Associate Professor of Instruction, The University of Texas at Austin

I am a presidency scholar who focuses on rhetoric. My first book looks at the locations of presidential speeches. In other words, do location choices help better inform us about priorities and decisions of administrations? I have published 3 books.

My first book, Why Presidential Speech Locations Matter: Analyzing Speechmaking from Truman to Obama (2018), examines the impact and importance of where presidents choose to speak.

My 2020 book, Donald Trump and the Kayfabe Presidency: Professional Wrestling Rhetoric in the White House, examines how Donald Trump uses professional wrestling language in the presidency to help sway the public. He uses wrestling tactics to craft manufactured realities that emphasize his worldview.
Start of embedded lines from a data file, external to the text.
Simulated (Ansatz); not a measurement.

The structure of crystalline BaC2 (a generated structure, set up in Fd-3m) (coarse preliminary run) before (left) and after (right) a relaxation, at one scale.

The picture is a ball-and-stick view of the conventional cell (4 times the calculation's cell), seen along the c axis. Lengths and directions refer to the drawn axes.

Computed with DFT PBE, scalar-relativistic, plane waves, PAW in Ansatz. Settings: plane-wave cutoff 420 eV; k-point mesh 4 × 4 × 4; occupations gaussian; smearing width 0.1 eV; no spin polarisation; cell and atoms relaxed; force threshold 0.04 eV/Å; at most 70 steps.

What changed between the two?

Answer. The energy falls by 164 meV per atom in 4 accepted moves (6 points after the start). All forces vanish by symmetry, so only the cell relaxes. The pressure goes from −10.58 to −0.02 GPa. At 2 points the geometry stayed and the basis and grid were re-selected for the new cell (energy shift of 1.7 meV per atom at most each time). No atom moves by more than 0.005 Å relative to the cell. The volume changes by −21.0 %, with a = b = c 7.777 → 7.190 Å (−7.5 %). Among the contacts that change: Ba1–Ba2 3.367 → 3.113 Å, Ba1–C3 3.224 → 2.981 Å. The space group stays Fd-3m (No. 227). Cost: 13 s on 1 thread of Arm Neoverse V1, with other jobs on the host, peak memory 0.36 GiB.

My 2024 book is Eugenics in American Political Life: How the Politics of Superiority Still Shape Us Today. From the book blurb, here's what this book is about: Shannon Bow O’Brien charts the foundations of the ideas, significant influences, and influencers of the movement in the last 19th and early 20th centuries. She discusses how these ideals and social life shaped American culture and encouraged attitudes toward racial and ethnic biases, including immigration policies in that period. O’Brien examines how the founding of the United States of America was built on unwanted individuals from the United Kingdom; transported felons and indentured servants were many of the original colonists. As the population forged its new nation, many of these individuals were the focus of restrictive immigration policies that sought to amend the identity of the American citizen and sought to define acceptable roles for Black persons within American society. Faithful slave monuments provided physical models to help engrain these roles within American life. O’Brien traces the development of the Mammy statue movement and its intersectionality with the restrictive immigration laws. Finally, she turns to the rhetoric of Donald Trump and contextualizes his speech in the ideology of the superiority of White Nordic nativism within American life.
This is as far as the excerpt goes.